“It depends how you count ’em…” has been a constant refrain through the cultural education exchange visit in Finland this week. Whether it’s golf courses in Espoo (7 or 8), municipalities in Helsinki (4 or 14) or lakes in Finland (187,888 plus or minus), it all depends on how you count them. For phenomena you might think are pretty unequivocal (when is a golf course not a golf course?), it turns out that there is a lot more to a thing than meets the eye.
Walking along the coast line of the Tooivo Kuulas park this morning you can see why. One moment the lake looks like an impressively large pond; the next it stretches way off into the distance and it conjures up memories of Balaton Lake in Hungary; and soon enough you find out that it’s not a lake at all but just another link in the supply chain to the Baltic Sea.
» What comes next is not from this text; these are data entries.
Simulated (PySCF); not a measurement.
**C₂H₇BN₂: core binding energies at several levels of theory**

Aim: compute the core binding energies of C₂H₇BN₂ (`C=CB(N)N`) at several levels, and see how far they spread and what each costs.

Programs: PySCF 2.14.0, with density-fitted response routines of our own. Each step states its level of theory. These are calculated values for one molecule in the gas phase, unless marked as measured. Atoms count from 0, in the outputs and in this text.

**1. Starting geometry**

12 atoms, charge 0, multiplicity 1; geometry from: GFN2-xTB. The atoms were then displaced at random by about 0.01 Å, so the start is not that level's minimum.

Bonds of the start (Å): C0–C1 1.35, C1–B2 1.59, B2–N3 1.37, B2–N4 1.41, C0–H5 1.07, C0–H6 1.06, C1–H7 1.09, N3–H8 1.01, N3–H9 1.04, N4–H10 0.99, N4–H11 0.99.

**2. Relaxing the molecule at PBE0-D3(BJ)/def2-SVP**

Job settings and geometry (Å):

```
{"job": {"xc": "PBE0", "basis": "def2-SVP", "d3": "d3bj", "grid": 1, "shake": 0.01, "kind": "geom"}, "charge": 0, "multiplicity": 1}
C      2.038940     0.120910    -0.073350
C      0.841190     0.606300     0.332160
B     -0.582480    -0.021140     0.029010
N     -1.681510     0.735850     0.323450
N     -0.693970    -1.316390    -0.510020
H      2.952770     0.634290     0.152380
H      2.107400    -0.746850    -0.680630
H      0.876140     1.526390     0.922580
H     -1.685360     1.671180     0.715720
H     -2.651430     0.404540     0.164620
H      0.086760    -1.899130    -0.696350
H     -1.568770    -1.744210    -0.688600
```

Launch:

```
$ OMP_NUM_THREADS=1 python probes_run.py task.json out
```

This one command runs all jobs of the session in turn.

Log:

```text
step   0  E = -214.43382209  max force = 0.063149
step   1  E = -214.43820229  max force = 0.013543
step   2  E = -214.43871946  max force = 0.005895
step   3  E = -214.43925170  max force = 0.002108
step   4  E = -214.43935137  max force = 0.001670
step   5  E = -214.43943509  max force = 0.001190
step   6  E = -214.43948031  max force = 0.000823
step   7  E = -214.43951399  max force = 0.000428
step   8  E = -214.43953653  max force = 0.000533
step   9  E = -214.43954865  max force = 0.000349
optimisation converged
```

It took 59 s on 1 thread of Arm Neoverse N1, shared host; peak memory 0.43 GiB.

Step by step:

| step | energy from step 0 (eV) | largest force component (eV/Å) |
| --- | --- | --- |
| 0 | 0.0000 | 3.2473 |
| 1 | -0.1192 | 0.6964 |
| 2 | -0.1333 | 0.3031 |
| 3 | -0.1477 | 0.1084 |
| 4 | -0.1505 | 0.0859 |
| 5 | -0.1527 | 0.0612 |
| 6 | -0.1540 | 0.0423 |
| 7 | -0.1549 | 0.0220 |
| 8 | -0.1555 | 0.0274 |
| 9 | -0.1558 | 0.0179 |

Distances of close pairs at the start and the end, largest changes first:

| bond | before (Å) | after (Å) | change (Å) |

It struck me that the same case could be said for student attainment. How can a country’s education system said to be performing well? Through its ratings on the PISA scale? Numbers of students who graduate into work on completion of their undergraduate study? Aggregated ratings on a mental health scale of well being? Like the lakes in Finland, it depends on how you count them. My top PISA rating may be nothing more than a drop in your Baltic Sea when it comes to evaluating the relevance those ratings have on students lives.
Whilst it’s temporarily startling that Espoo has a disputed number of golf courses in its territory, it is comforting to think that if we can’t count golf courses with confidence, we can confidently be a little less confident about the value of numbers when it comes to understanding the effects of cultural education on our children.